2 Paradoxes For Mortgage Rates

News

Mortgage rates were microscopically higher today, which is paradoxical on two levels.  The first paradox has to do with today’s bond market improvements.  Bonds underlie rates and bond market improvements coincide with rates moving lower–usually!  In some cases, the day-to-day change in the bonds that underlie mortgage rates can be quite a bit smaller than the change in US Treasuries (the core of the US bond market).  That was part of the problem today.  The other part had to do with weakness yesterday afternoon.  That weakness meant today’s improvements merely got mortgage-backed bonds back to yesterday morning’s levels despite being in stronger territory compared to yesterday afternoon’s latest levels.

The second paradox has to do with the most prevalent mortgage rate headline out in the world today.  It’s some iteration of “mortgage rates lower this week.”  Any such headline is almost certainly citing Freddie Mac’s weekly mortgage rate survey which, although accurate over time, tends to be stale.  That’s the case today as Freddie’s survey was merely getting caught up to the drop in rates it failed to detect last week.  In other words, the rates seen on the first few days of this week are indeed lower than those seen on the first few days last week.  But if we look at rates from last Thursday or Friday (or even from yesterday) as a baseline, today’s are flat to slightly higher. 

Today’s Most Prevalent Rates

  • 30YR FIXED – 4.625
  • FHA/VA – 4.375%
  • 15 YEAR FIXED – 4.00%
  • 5 YEAR ARMS –  3.75-4.25% depending on the lender


Ongoing Lock/Float Considerations
 

  • Rates have been moving higher in a serious way due to headwinds that cannot be quickly defeated.  These include the Fed’s increasingly restrictive monetary policy outlook, the increased amount of Treasury issuance to pay for the tax bill (higher bond issuance = higher rates), and the possibility that fiscal stimulus results in higher growth/inflation.

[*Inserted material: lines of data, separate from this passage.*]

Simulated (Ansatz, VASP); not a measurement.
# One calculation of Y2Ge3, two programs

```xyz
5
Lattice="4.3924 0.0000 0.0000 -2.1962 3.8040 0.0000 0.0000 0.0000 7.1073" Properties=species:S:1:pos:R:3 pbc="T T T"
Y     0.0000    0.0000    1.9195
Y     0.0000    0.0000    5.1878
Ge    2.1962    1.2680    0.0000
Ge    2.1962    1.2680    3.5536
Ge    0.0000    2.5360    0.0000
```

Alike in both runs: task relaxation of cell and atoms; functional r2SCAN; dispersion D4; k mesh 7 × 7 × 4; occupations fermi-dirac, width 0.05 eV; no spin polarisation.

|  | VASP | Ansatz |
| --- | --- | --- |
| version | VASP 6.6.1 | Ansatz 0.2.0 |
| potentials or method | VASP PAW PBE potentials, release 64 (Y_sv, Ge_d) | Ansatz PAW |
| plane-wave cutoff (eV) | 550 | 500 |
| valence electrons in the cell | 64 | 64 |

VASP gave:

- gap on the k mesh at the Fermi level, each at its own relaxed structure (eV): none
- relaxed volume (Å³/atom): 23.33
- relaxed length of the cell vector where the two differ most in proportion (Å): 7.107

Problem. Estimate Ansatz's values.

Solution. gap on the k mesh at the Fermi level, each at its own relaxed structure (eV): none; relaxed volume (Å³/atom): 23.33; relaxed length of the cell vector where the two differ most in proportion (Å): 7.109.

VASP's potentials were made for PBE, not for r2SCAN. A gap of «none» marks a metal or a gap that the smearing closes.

  • While we may see periodic corrections to the broader trend toward higher rates, it’s safer to assume that broader trend can and will continue.  Until that changes, it makes much more sense to remain heavily-biased toward locking as opposed to floating.
  • Rates discussed refer to the most frequently-quoted, conforming, conventional 30yr fixed rate for top tier borrowers among average to well-priced lenders.  The rates generally assume little-to-no origination or discount except as noted when applicable.  Rates appearing on this page are “effective rates” that take day-to-day changes in upfront costs into consideration.